But astonishingly, his only anecdote from an actual entrepreneur using PayPal is devastating: "The problem was access to money. Because Naomi is Canadian but has lived in the United States, the United Kingdom, and elsewhere, she often has issues with her PayPal account being closed as she travels the world, leaving her with plenty of funds in the account but no way to access them" [181, emphasis in original].

Instead of turning this into a teachable moment about the vagaries of using PayPal for your online payments processing (which I'd be happy to tell Chris all about), he describes her borrowing money from a stranger to pay conference registration fees. I'm glad Naomi worked something out, but for your typical entrepreneur who foolishly depended on PayPal for worldwide payments processing, this situation would be simply devastating.

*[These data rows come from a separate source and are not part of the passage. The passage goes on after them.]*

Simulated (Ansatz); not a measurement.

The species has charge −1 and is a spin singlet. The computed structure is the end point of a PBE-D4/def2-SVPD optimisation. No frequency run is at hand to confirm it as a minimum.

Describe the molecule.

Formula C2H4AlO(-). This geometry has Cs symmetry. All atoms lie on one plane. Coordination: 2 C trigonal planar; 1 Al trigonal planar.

And indeed, the entire book is full of inspirational aphorisms rather than concrete advice on the mechanics of running a small business.

Guillebeau is either gullible or naive about the 1099 economy

Repeatedly through "The $100 Startup," Guillebeau refers to people "deciding" whether to work or employ workers as employees or independent contractors.

Regarding a designer who returned to work after leaving her job to start a small business, he writes, "Also, Tsilli now worked as a contractor instead of an employee, and that gave her an unexpected but important sense of still earning all her income 'on her own,' with roughly half coming from the studio and half from her business" [230].

Regarding a transcription service: "Then she made another key decision: not to hire employees but only hire contractors. By building the team on a contract-only basis, she had more flexibility to increase or downsize the numbers, depending on market needs...(The contractors all understand that the work is cyclical and future projects aren't guaranteed)" [222].

Let me be clear: a wide swath of the American workforce is improperly classified as independent contractors in order to reduce the payroll tax burden on their employers. Employee and independent contractor status is not properly a "decision" made by either the employee or the employer: it's a legal determination based on the facts and circumstances of their employment. And the default, absent a raft of mitigating circumstances, is for employee status.

Guillebeau's studied ignorance of this problem treats the classification as a "business decision." It's not, and he invites abuse by suggesting it is.

I run a $205 startup, and I'm glad I didn't read this book before I started

Over two years into this project, I've made a lot of mistakes, many of which I recognize in the stories in this book (can you say affiliate links?). But if I had in mind the mechanistic, profit-oriented vision this book proselytizes when I started, I don't think I would have made it to my one-year anniversary, let alone still be blogging over two years later.

Guillebeau's vision of entrepreneurship is deadening, profit-oriented, and capitalistic, red in tooth and claw. That's fine: American culture is deadening, profit-oriented, and capitalistic. But his attempt to reimagine that culture and the role of the entrepreneur within it as a lone voice crying out in the wilderness for freedom does a disservice to those who truly reject the relentless pursuit of wealth as the principle goal of life.

"Pound Foolish" is a pretty good book

I recently finished "Pound Foolish: Exposing the Dark Side of the Personal Finance Industry" by Helaine Olen, and thought I'd share some of my initial reactions to the book, since it's a topic that's related to travel hacking in odd ways.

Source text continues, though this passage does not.